What's more confusing than Barack Obama's family with all the various half-siblings and other relatives sired by his polygamous father and grandfather? What we really need to sort it out is a reality TV show:
With the Dunham-Hawaiian/Obama-Kenyan/Soetoro-Indonesian family tree, over the past few years it's become hard to keep track of all the president's Kenyan paternal cousins, step-grandmothers, half-brothers, half-sisters, aunts, and uncles.
To remedy that confusion, America may be willing to explore the exotic and agree to overlook molestation, DWIs, and illegal status for a couple of months, invite the Obama clan to a huge mansion in the style of the Bachelor Pad, and before the 2012 election really get to know what ancestral dysfunction shapes Barack's behavior.
The premise of the "Yes We Kenya Clan" reality show would be to see which family members can ingratiate themselves to the president to the point where he actually acknowledges that they're blood relatives.
Whoever survives for the duration will get to move out of his or her respective housing project, be granted amnesty, or be excused from jail time or probation.
On the finale, the president, under duress, will "share the wealth" by either inviting the winner to the White House for Thanksgiving, pulling some strings with the INS or British law enforcement, or volunteering to finance their living expenses by doubling his/her income from $1 to $2 per month.

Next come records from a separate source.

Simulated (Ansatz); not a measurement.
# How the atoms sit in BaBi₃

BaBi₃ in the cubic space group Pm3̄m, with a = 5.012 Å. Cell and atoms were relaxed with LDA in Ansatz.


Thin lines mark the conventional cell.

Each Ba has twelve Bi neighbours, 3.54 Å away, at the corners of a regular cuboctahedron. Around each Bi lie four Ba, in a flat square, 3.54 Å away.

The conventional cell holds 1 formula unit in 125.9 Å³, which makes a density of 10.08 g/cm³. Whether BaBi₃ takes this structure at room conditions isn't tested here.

Let's face it: for a president supposedly so concerned with fairness, there is a glaring inequity when it comes to relatives. Heck, Marian Robinson lives in the White House, eats kale from the organic garden, and globe-trots with daughter Michelle on the taxpayers' dime. Yet Barry's Aunt Janie hasn't even attended a backyard BBQ or slept over once in the Lincoln bedroom.
Come on, Barry! Man up for your father's family. After all, it is Father's Day. Still, I wouldn't let Uncle Samson be alone with the kids.